X Close

Centre for Advanced Research Computing

Home

ARC is UCL's research, innovation and service centre for the tools, practices and systems that enable computational science and digital scholarship

Menu

Archive for April, 2024

The importance of collaboration: The latest engagement between DiRAC and ARC

By Connor Aird, on 26 April 2024

When time is scarce on a research project, it is important to continuously plan and effectively collaborate with the whole team. A good example of this is the DiRAC project, Spontaneous Symmetry Breaking in 3d Models of Fermions with Prof Simon Hands (PI) which, due to a funding deadline, had to be delivered in 5 weeks. This project aims to explore the phase diagram of a relativistic field theory of fermions using a code base developed by Prof Hands et al, known as thirring-rhmc. However, the collaboration with ARC and Prof Hands covered a much smaller scope.  

Aims 

Our aim was to migrate the work of a PhD student (Dr Jude Worthy) into the default branch of the thirring-rhmc code base. Once this was completed, the intention was that some performance improvements could be investigated as part of the project. Jude’s work implemented a higher accuracy but consequently lower performance formulation (Wilson kernel) of something already implemented in the code base (Shamir kernel). This reduction in performance is the reason for the desire to gain some performance improvements. However, from the PI’s initial comments, it was clear that the key aim remained the code migration – “…I’m increasingly convinced it only makes sense to pursue this research program further if an improved formulation is employed, so the Shamir -> Wilson transition as essential”. 

Obstacles 

Several obstacles threatened the success of this project. Development on the original version of thirring-rhmc had continued throughout Jude’s PhD but unfortunately git had not been used to develop the Wilson kernel. Therefore, the two codes had diverged significantly with no clear indication as to what degree. Due to this divergence, it was vital to develop a continuous testing suite to have any chance of success. However, the outputs of thirring-rhmc are statistical in nature and can, whilst remaining correct, vary significantly with only slight changes to the code. Therefore, a lot of domain specific knowledge would be required to design these tests. 

What we did 

This project’s strict time constraints required us to take a methodical approach to planning our work. For each task, we defined a clear definition of done and ensured we understood how that individual piece of work helped progress towards our key aim. Continuously planning our tasks in this way was essential to our success. 

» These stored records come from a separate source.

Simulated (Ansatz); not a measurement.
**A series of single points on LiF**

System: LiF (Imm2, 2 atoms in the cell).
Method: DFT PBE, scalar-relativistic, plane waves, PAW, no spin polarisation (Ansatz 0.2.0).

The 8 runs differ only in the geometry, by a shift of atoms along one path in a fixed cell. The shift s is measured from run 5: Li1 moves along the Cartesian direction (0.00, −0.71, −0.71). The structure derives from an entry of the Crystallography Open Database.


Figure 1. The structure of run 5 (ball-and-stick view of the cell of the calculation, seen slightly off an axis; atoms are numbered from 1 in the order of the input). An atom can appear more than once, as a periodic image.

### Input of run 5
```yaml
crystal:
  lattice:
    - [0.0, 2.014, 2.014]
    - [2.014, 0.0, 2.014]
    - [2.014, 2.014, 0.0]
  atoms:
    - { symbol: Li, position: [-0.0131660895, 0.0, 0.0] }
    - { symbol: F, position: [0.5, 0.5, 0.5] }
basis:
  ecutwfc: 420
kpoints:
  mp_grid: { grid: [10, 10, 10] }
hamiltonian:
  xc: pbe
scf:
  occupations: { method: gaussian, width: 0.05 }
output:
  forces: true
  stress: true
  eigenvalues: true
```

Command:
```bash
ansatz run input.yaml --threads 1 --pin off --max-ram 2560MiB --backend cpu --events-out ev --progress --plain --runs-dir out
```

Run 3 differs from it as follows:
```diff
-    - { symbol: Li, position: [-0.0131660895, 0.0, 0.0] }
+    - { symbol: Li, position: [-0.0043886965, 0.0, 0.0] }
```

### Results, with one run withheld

The lack of clarity around what changes in the Wilson kernel were significant meant our first task was to set up reliable unit tests. With these tests in place, we could confidently alter the code and catch any breaking changes we might introduce. Helpfully, some stale tests were already present in the repository. With Simon’s domain knowledge, we were able to update these existing tests to create a working test suite. When these tests failed and highlighted issues we couldn’t solve independently, we were able to quickly reach a solution through regular communication with Simon. Simon’s domain knowledge was an invaluable asset throughout the project. As a bonus, we were able to demonstrate the confidence regular testing gave us when carrying out large refactors and migrations. This will hopefully increase the chances of Simon’s research team continuing to maintain and build upon these tests, therefore preventing the tests going stale again. This is a great example of how close collaboration between RSEs and Researchers can benefit both parties. 

This close collaboration and communication with Simon helped to quickly increase our knowledge of the code base and research domain. Due to this better understanding, we identified the likely causes of two known issues with Jude’s code. Most notably, we identified that the inflated value of an input parameter was a key reason for the Wilson kernels reduced performance.  

Conclusion 

To conclude, RSEs and Researchers work best together when they effectively communicate. Siloing the domain knowledge of these two parties only reduces the chances of success. Our projects are collaborations and can only succeed if we work in this way from the very beginning. 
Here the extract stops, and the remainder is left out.